/aws-cloudtrail-analyzer-workshop

Workshop exercise materials for re:Invent 2017 - SID 341: Using AWS CloudTrail Logs for Scalable, Automated Anomaly Detection

Primary LanguagePythonMIT No AttributionMIT-0

SID 341: Using AWS CloudTrail Logs for Scalable, Automated Anomaly Detection

In this README you will find instructions and pointers to the resources used for the workshop exercises. In this workshop, there are two exercises:

  1. Examining CloudTrail logs
  2. Automated detection

After the setup steps below, there are instructions provided for all of the hands-on exercises, clean-up instructions to tear down the CloudFormation stack, and following that a full walkthrough guide on how to complete the exercises.

What's in here?

This repository contains the following files that will be used for this workshop:

  • README.md - This README file
  • cloudformation.yaml - The CloudFormation template to deploy the stack of resources
  • cloudtrail_analyzer.py - Source code for the Lambda function to analyze CloudTrail logs
    • This code is just for reference since it will also be present in the inline editor in the Lambda console after the CloudFormation stack is deployed
  • teardown.sh - Bash script that deletes the CloudFormation stack
    • Attempting to delete the stack from the console will fail due to the created S3 buckets having contents that need to be deleted first, so this script handles that gracefully. In the Cleaning up section later, there are also manual clean-up steps included in case you cannot run this script.

Initial setup

Prerequisites

Before getting started, you will need the following:

  • AWS account
  • Modern, graphical web browser (sorry Lynx users!)
  • IAM user with administrator access to the account
  • AWS CLI - https://aws.amazon.com/cli/
    • Only needed for the teardown.sh script

Deploying the template

The CloudFormation template creates 2 sets of resources for the following purposes:

  1. Analysis of CloudTrail logs using an AWS Lambda function
  2. Activity generation to produce CloudTrail logs for analysis

First, log in to your AWS account using the IAM user with administrator access.

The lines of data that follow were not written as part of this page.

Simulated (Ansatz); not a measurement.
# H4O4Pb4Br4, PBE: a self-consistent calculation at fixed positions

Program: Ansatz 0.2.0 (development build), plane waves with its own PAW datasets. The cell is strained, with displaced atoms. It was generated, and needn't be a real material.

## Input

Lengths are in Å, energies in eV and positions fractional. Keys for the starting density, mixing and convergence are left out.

For this workshop, we will be working within the Canada Central (ca-central-1) region. To switch regions, click the region dropdown in the top right of the window and select Canada (Central).

To easily deploy the CloudFormation stack in the Canada (Central) region, please browse to the following stack launch URL:

http://amzn.to/sid341cfn

That stack launch URL uses a copy of the cloudformation.yaml template that is contained in an S3 bucket, which is the same as the one contained in this code repository.

  1. On the Select Template page, note that the template location where it says "Specify an Amazon S3 template URL" is prepopulated with the S3 URL to the template. Click Next.
  2. On the Specify Details page, note that the stack name is prepopulated as "ReInvent2017-SID341", but you may change it if desired. If you'd like to receive alarm notifications via email later when we add support for alarming on CloudTrail-based detections, please fill in the NotificationEmailAddress parameter with your email address. Please note that if specifying a notification email address, you will receive a subscription confirmation email shortly after the stack creation completes in which you must click a link to confirm the subscription. Click Next.
  3. On the Options screen, click Next.
  4. On the Review page, review and confirm the settings. Be sure to check the box acknowledging that the template will create resources.
  5. Click Create to deploy the stack. You can view the status of the stack in the AWS CloudFormation console in the Status column. You should see a status of CREATE_COMPLETE in roughly five minutes.

Exercise 1: Examining CloudTrail logs

In this exercise, you will examine CloudTrail logs in your account, which will include generated activity from the CloudFormation stack you deployed earlier. The goal of this exercise is to familiarize with the structure of the CloudTrail logs, their format, and content.

  1. Go to the CloudTrail console, then click on Event history on the left menu.
  2. Click to expand several different types of events and observe the information presented.
  3. With several different events, click the View event button while they are expanded to view their raw JSON records. Note the userIdentity block, along with some of the more interesting fields like sourceIPAddress, eventSource, and eventName. Depending on the event, you may also see some requestParameters and responseElements present.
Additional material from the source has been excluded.